He made it through another year. Bank of America (BAC -1.07%) CEO, Brian Moynihan, celebrated his third anniversary (or birthday, if you like) in mid-December. Let's take a look back at Moynihan's tenure for his greatest hits (and misses), and what it means for B of A and investors going forward.

MISS: Debit-card fee debacle
All hell broke loose in 2011, when the news that customers from most of the nation's banks would be charged $5 per month to use their debit cards. More than 20,000 customers vowed to leave Bank of America if saddled with fees, regardless of methods to negate the fee (i.e., setting up a direct deposit).  Rival banks quickly dropped their fees, leaving B of A in the dust.

As former head of the bank's retail segment, Moynihan had a history of opposition toward fees. In late 2009, he spearheaded the abandonment of B of A's reliance on revenue from overdraft fees. Conscious of the customers most affected by the fees, generally those with low income, Moynihan made the effort to ease their burden. Eventually it proved to be costly for the bank, with revenues down 22% between 2009 and 2011 .

But there was a distinction that made the new fees more palatable for Moynihan -- they're usage fees, not punitive ones like the overdrafts had been. Customers were charged for a service provided. It may have been this distinction that caused the bank to delay revoking the fees, fueling customer ire.

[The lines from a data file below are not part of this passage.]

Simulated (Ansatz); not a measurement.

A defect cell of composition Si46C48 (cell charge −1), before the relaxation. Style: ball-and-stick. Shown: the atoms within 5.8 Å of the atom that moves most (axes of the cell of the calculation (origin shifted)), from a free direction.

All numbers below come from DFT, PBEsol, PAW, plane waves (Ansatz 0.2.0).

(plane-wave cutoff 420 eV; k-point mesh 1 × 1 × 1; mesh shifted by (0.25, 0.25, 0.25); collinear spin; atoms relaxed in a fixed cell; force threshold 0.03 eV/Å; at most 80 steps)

HIT and MISS?: Project New BAC
On one hand you have a renewed focus on building a stronger company. On the other hand, you have job cuts -- a necessary evil to achieve company goals. The bank's plan to shed 30,000 jobs would save it $5 billion. And though the company spouted reassurances that attrition and elimination of open positions would make up a substantial portion of that number, it gave many Americans a bad taste since the country had been struggling with high unemployment for years.

Otherwise, Moynihan's Project has been a success story. By putting non-core business segments up for sale and refocusing attention to the core functions of the bank, he's made it a leaner, simpler business. The initiatives have also helped clean up B of A's books, reducing non-performing loans as a percentage of the bank's loan portfolio from 4.4% in 2009 to 2.9% as of Sept. 2012.

Moynihan may have been at the helm while the bank posted huge losses in 2010 and parts of 2011, but his vision and leadership have helped return Bank of America to profitability -- with more room to grow in 2013.

HIT: Legal settlements
Bank of America has undoubtedly had the toughest time recovering from the financial crisis. With its acquisition of Countrywide, sub-prime mortgage-underwriter extraordinaire, legal woes continue to haunt Bank of America and its investors. But Moynihan's approach to these troubles is right on target -- rip off the bandage and move forward.

Just yesterday, the bank agreed to a $10+ billion deal with Fannie Mae to settle mortgage claims from the housing bust. The deal garnered positive and negative responses alike, even within the walls of the Fool. All in all, the bank has agreed to $32 billion in settlements  -- a massive hit, even for the largest bank in America.

But the recent deal looks to prevent further governmental litigation, something that will give the company and its stock a much needed reprieve. The uncertainty of legal fees and penalties has continued to plague Bank of America, and kept investors away. With the newest settlement, the light at the end of the tunnel is getting brighter.

HIT: Warren Buffett investment
I recently examined the impact of Berkshire Hathaway's (BRK.A -0.30%) 2011 investment in Bank of America, and whether it was responsible for the bank's impressive 2012 rebound. And although I came to the conclusion that it was not the determining factor behind B of A's price doubling, it was an extremely important event all the same.

Buffett's investment in Bank of America was based on his belief that the company was strong and had great management. This vote of approval was a much needed boost for the bank, which had recently posted an $8.8 billion loss and was losing investor confidence left and right.

Moynihan was reluctant to accept Buffett's bid at first. The CEO had been reassuring Wall Street that the bank was financially solid, and it didn't need to raise capital, despite losses. Moynihan's final acceptance of the investment solidified his position as a pragmatic and logical leader -- one who is willing to set aside pride to do what's needed for his company.

HIT: Basel III capitalization
Following the financial crisis, most analysts  wrote off Bank of America as the worst of the nation's banks. This included views of the its capital position and even its viability in the future. But as of its Sept. 2012 earnings release, analysts began singing a different tune.

Under Moynihan's Project initiatives, the bank has raised the most capital in preparation for implementation of the new Basel III capital requirements.

Bank

Tier I Capital Balance

Capital Ratio under Basel III

Bank of America

$136.4 billion

8.97% 

Citigroup (C -1.09%)

$106 billion

8.6% 

JPMorgan (JPM 0.15%)

$139 billion

8.4% 

Wells Fargo (WFC -1.11%)

$111.4 billion

8.02% 

US Bancorp (USB -1.49%)

$29.6 billion

8.2% 

Source: Company Q3 2012 earning presentations.

With the recent announcement of regulators easing the Basel III requirements and extending the benchmark dates, Bank of America has even more breathing room to continue expanding and improving its core business without concerns of capital.